What? You don't have the space to grow garden tomatoes? Here's how to grow tomatoes in containers.
This soup is so simple to make and it tastes amazing. Plus, it's a great way to get some nutrients into your diet.
Health Benefits of Tomatoes
Tomatoes are tonic and they increase longevity. They have high vitamins A, B, and C. Their high acid content preserves the vitamin C when they cook. The acids increase the alkaline content of the blood, which is nourishing for the blood.
Use Only Garden-Fresh Tomatoes
With garden-fresh tomatoes in abundant supply, summer and fall are the perfect times to enjoy this quick and easy roasted soup.
This recipe should only be made when you have access to garden-fresh tomatoes. Supermarket offerings are generally picked when green, given a chlorine bath and a rinse, blow-dried, and oil-coated.
Then they are chilled to halt any – God forbid – ripening and treated with gasses that redden them without ripening. What you get is a bright red, unripe, and tasteless THING.
Just say NO!
Tomatoes belong to the nightshade family and can be green, yellow, or red.
For a nicer look to your homemade tomato soup, use tomatoes of the same color. We used yellow here. If you mix yellow and red tomatoes, the end result is an unattractive hue that isn't very appetizing.

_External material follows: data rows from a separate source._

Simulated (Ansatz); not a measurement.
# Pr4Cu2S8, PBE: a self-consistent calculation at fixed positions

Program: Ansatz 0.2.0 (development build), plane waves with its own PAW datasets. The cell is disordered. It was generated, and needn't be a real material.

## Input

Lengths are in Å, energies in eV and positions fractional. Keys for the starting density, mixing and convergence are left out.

Also, the tomatoes should be fragrant and somewhat soft and juicy for this soup to rock your world. Show roasting your tomatoes will bring out their natural sweetness.
How To Make Homemade Tomato Soup
Garden Fresh Roasted Tomato Soup
- 2 lbs Ripe tomatoes
- 1 tbsp Garlic powder
- 1/2 cup Vegetable stock
- 1 large Bunch fresh basil washed and patted dry, plus additional sprigs for garnish
- 1 medium Yellow onion, peeled and cut into quarters
- 2 stocks Celery washed and cut into smaller chunks
- 2 large cloves Garlic, peeled
- 1 tbsp ground cumin
- 3 tbsp Full Fat Coconut Milk
- 1 large bunch Red radishes
- several very thin slices of tomato
- sprigs of fresh basil
- Preheat the oven to 300 F and line a large rimmed baking sheet with parchment paper or a Silpat baking mat. Set aside.
- Slice yellow tomatoes into 1/2" slices and place them on a prepared baking sheet. Leave room between slices to prevent over-crowding. Sprinkle with salt, pepper, and garlic powder.
- Place baking sheet in preheated oven and roast for approximately 2 hours until the tomatoes are browned around the edges.
- Wash and pat radishes dry before slicing them into thin pieces*. Place on a lined baking sheet and sprinkle with salt and black pepper, to taste. Place in the oven with the tomatoes, but be sure to check on them frequently because they will brown up much faster than the tomatoes. Roast until slightly browned and crisp. Remove from the oven and reserve to garnish the finished soup.
- *TIP: For best result, use a Mandlone slicer for radishes to achieve even thickness.
- Once the tomatoes are done roasting, remove them from the oven and cool slightly. Add roasted tomato slices to a high-powered blender or food processor, along with the stock, basil, onion, celery, garlic, cumin, coconut milk. Season with salt and black pepper to taste.
- Blend on high until smooth and thoroughly combined. Taste and adjust seasonings as needed. If desired, add additional vegetable stock, 1 tablespoon at a time, and re-blend to achieve desired consistency.
- To serve, top with roasted radishes and a sprig of fresh basil. Enjoy!